You probably want to stop with inheritance at this point and just focus on learning programming, lifecycles of things in Unity, and the Unity API. There is nothing wrong with inheritance but it is a very advanced subject, and beware that Unity only barely uses inheritance and instead uses a component hierarchy. As Praetor said above, you are likely to run into all kinds of baffling weird behavior trying to jam inheritance into Unity without understanding things.
If you’re just starting out, I highly recommend these tutorials. They will give you a great survey of what is going on with programs that interoperate tightly with Unity:
Imphenzia / imphenzia - super-basic Unity tutorial:
https://www.youtube.com/watch?v=pwZpJzpE2lQ
Jason Weimann:
https://www.youtube.com/watch?v=OR0e-1UBEOU
Brackeys super-basic Unity Tutorial series:
https://www.youtube.com/watch?v=IlKaB1etrik
Sebastian Lague Intro to Game Development with Unity and C#:
https://www.youtube.com/watch?v=_cCGBMmMOFw
Remember also how to do tutorials properly:
Tutorials are a GREAT idea. Tutorials should be used this way:
Step 1. Follow the tutorial and do every single step of the tutorial 100% precisely the way it is shown. Even the slightest deviation (even a single character!) generally ends in disaster. That’s how software engineering works. Every single letter must be spelled, capitalized, punctuated and spaced (or not spaced) properly. Fortunately this is the easiest part to get right. Be a robot. Don’t make any mistakes. BE PERFECT IN EVERYTHING YOU DO HERE.

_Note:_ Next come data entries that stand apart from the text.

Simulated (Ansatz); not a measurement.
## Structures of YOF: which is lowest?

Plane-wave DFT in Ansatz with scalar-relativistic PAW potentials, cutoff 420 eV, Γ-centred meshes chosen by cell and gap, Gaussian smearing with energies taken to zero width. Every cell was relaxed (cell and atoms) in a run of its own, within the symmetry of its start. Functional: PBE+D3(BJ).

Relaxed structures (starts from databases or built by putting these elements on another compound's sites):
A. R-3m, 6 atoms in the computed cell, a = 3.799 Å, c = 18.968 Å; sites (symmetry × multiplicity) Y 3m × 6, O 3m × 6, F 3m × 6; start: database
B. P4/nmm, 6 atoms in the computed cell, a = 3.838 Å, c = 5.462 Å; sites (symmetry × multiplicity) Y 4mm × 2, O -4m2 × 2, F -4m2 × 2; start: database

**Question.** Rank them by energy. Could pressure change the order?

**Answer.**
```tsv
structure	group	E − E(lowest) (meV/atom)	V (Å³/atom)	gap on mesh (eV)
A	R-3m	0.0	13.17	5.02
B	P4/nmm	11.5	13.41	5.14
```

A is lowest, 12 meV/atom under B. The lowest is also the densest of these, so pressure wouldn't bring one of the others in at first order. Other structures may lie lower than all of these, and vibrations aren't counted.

Step 2. Go back and work through every part of the tutorial again, and this time explain it to your doggie. See how I am doing that in my avatar picture? If you have no dog, explain it to your house plant. If you are unable to explain any part of it, STOP. DO NOT PROCEED. Now go learn how that part works. Read the documentation on the functions involved. Go back to the tutorial and try to figure out WHY they did that. This is the part that takes a LOT of time when you are new. It might take days or weeks to work through a single 5-minute tutorial. Stick with it. You will learn.
Step 2 is the part everybody seems to miss. Without Step 2 you are simply a code-typing monkey and outside of the specific tutorial you did, you will be completely lost.
Of course, all this presupposes no errors in the tutorial. For certain tutorial makers (like Unity, Brackeys, Imphenzia, Sebastian Lague) this is usually the case. For some other less-well-known content creators, this is less true. Read the comments on the video: did anyone have issues like you did? If there’s an error, you will NEVER be the first guy to find it.
Beyond that, Step 3, 4, 5 and 6 become easy because you already understand!